On Thursday night, West Lafayette City Councilman David Sanders hosted a forum for the six candidates running for the West Lafayette School Board. It was not a lengthy affair. Opening, closing, and two questions that all of the candidates answered. One of the questions was fairly anodyne – what do you want to accomplish if you are elected? The second question, however, was a bit of a curve ball. He asked if the candidates supported charter schools. This really should have been a bunny of a question. If you’re running to be on the board of a traditional public school as strong as the West Lafayette Community School Corporation, there is no upside to embracing charters. You should be committed to keeping a good thing going.

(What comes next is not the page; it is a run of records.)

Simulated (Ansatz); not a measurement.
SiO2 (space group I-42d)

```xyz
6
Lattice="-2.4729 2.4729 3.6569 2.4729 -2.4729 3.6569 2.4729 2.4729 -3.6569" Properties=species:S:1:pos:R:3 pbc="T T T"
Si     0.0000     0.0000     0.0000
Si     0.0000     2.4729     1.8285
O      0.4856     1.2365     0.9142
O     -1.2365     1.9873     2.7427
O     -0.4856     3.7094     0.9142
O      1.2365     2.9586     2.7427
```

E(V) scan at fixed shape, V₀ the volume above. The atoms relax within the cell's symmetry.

The two incumbents, Witt and Springer, are categorically against charters. They’ve been in the trenches for many years and have seen how the Indiana General Assembly has used charters and private school vouchers to undermine the traditional public schools in Indiana. While it may work in other places, it’s a non-starter here. (As I’ve pointed out on this blog, Massachusetts has managed to make some productive use of charters, but it has a regulatory structure that the Indiana General Assembly will never, ever embrace.) A third candidate, George Lyle, seemed to recognize that as well, nodding toward the theory behind charters but not supporting the way they’re implemented here.
On the other side of the fence, we have an anti-incumbent group of three candidates. That this group is receptive to charter schools is a matter of concern. Wang and Mumford said clearly that they support charter schools. Janes who answered the question later in the line up and perhaps sensing the mood of the crowd, hedged quite a bit before ultimately landing on the the position that West Lafayette was not the place for them. [Update 9/26/2022: I’ve received feedback from people who disagree with my characterization of the Janes’ response. My recollection was an answer that spent most of the time allotted speaking to why parents would want charter schools before, as I said, ultimately landing on the position that West Lafayette was not the place for charter schools. I do not recall the opposition to charters being stated in the beginning of the answer or hearing anything that alluded to concerns about how the State has used charters to undermine public education in Indiana. I guess the quibble was with me calling this a “hedge.” Fair enough. If a video of the forum surfaces, I’ll take a look at it to see if my recollection is faulty. Memories being what they are, it’s possible I conflated some of her response with the Mumford answer since the two seem aligned on most issues.]
So, what’s wrong with charter schools? In a Facebook post, one of our teachers said she couldn’t support a candidate who supports charters. A person in the thread respectfully disagreed, arguing that competition is good. Well, what’s wrong with that? Isn’t competition good? Not the way things are set up in Indiana. In the Massachusetts example, the charters are tightly regulated with a lot of good oversight by its state board of education so that charters and traditional public schools complement each other. In Indiana, on the other hand, it’s the wild west for charters. They don’t “compete” by the same rules. They fracture the school system, divert money from traditional public schools, and there is no evidence that students perform better in those charters — the outcomes are either the same or worse.